A PARTICULAR SET OF SKILLS

Peru 2015 | HEALTH & EDUCATION | INTERVIEW

TBY talks to Aurelio Alberto Rebaza, President of SENATI, on vocational education, the role of the private sector in improving human resources, and future objectives for the organization.

 Aurelio Alberto Rebaza
BIOGRAPHY
Aurelio Alberto Rebaza is the National Service Council President at the National Apprenticeship and Industrial Labor Service (SENATI) in Peru. He has served as Board President in the Lima Stock Market and as the CORPAC S.A. Board Vicepresident; Director of Cobrecom S.A., Compañía Minera Raura S.A., Fundición de Metales Vera S.A., Aeroperú S.A., and Comercial Systral S.A. He has carried out positions such as: Administration and Finance Manager of Indeco S.A., Chief Manager of Indusur S.A., and Chief Manager of Inversiones Cercanta S.A. He is an attorney, and graduated from the Pontificia Universidad Católica del Perú. In addition, he has completed graduate studies at the Academy of American and International Law at Southwestern University, the Legal Foundation in Dallas, Texas, accounting studies at ESAN, and an International MBA in Air Law.

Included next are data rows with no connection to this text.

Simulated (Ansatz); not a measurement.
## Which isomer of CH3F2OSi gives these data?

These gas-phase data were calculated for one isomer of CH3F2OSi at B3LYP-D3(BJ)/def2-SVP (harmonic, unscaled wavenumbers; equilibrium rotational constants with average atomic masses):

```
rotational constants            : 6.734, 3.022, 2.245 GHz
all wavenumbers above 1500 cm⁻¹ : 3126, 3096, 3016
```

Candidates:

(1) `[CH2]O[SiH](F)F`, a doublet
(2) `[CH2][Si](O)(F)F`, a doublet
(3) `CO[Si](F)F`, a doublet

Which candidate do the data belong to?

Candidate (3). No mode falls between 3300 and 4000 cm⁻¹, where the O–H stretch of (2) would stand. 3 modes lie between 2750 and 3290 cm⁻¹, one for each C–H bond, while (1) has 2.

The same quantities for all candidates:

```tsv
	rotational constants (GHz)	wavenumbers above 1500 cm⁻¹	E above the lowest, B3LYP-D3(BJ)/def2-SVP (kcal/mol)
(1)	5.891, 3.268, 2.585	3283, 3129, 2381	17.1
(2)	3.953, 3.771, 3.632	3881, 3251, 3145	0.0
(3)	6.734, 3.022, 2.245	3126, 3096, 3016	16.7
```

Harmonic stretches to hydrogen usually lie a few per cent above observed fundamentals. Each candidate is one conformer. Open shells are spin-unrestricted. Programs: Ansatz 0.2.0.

What role does SENATI play in technical and vocational education in Peru?

SENATI was founded under an initiative from the National Society of Industries. At that time, the National Society of Industries analyzed the national economic situation and drew attention to the lack of adequate technicians for the industry. It submitted a bill to congress to help the industrAy be part of the training in new technicians. The goal of SENATI is to train technicians for employment. It adopted the German dual system, in which the student is better prepared by undertaking work experience. Because of this, SENATI has been able to establish 82 educational centers in Peru, develop 64 three year professional technical training careers, and serve around 75,000 students a year. We also have 450,000 worker enrolments in short-term training programs of one or two months. The secret to our success has been the participation of the private sector in the education process.

What does SENATI do to maintain strong links with the private sector?

The structure of leadership in SENATI is composed of people in the industry. For example, currently we have 14 zone managements at the domestic level. We are located in different areas of the country, such as Arequipa, Chiclayo, and the jungle regions. They have boards of directors that are composed of industry members who are nominated by business chambers. These businessmen provide data to SENATI on their needs in the educational arena, because they are in the market and are best positioned to know it. We use this feedback from the businessmen to create our own academic programs for various courses. Besides the participation of the business community, we have consulting boards for different specialties that are also composed of businessmen, who consult on the selection and design of the programas we are set to teach. Among all our graduates, around 12,000 to 13,000 students a year, that is 90%, are immediately employed. The other 10% usually set up their own companies, or will pursue alternative options. We also conduct industry surveys to assess the degree of satisfaction of our students. Through this, we have learned that there is 95% satisfaction of our graduate's overall performance.

What is the importance of international links for SENATI, and what kind of international programs are you developing?

I recently made a trip to Germany to promote links with different universities there. We are establishing links with those German institutions operating the dual system. I also contacted German companies that have the dual system as well. Universities like Mannheim and companies like Bosch, Festo, Mercedes Benz, BMW, and others have the purpose of creating student and faculty exchanges as well as work internships. Independently of those international contacts, we have direct contact with companies such as Komatsu-Mitsui, which has donated $1 million to SENATI to instruct 105 students in the area of heavy machinery. We have also established contacts with other international companies keen to prepare technicians for their domestic operations. In the mining sector, we also have agreements with various companies for heavy machinery maintenance.

Why is having international links important for technical education?

It is important because it updates the field of technology, which is constantly changing. SENATI wants to be the leader of this technological education in Peru precisely by being linked to the international market and education. Generally we have constant contact with all the technical agencies of countries, like GIZ form Germany, French cooperation, JICA from Japan, the Spanish agencies, and also the Brazilian Agencies. We realize constant exchanges to improve our technology in Peru. Annually, an average of 30 foreign experts comes to SENATI to work with our teachers and students.

What are your goals for SENATI?

In the short term, we want to consolidate the investments we have made in infrastructure and equipment. In addition, we want to provide facilities for our students. Most of them come from public schools, and we want them to become first class students and to have all the facilities at their disposal that any other university would provide. On the other hand, we want to boost our Escuela Superior de Tecnología where we aim to position our best students in the development of new technologies.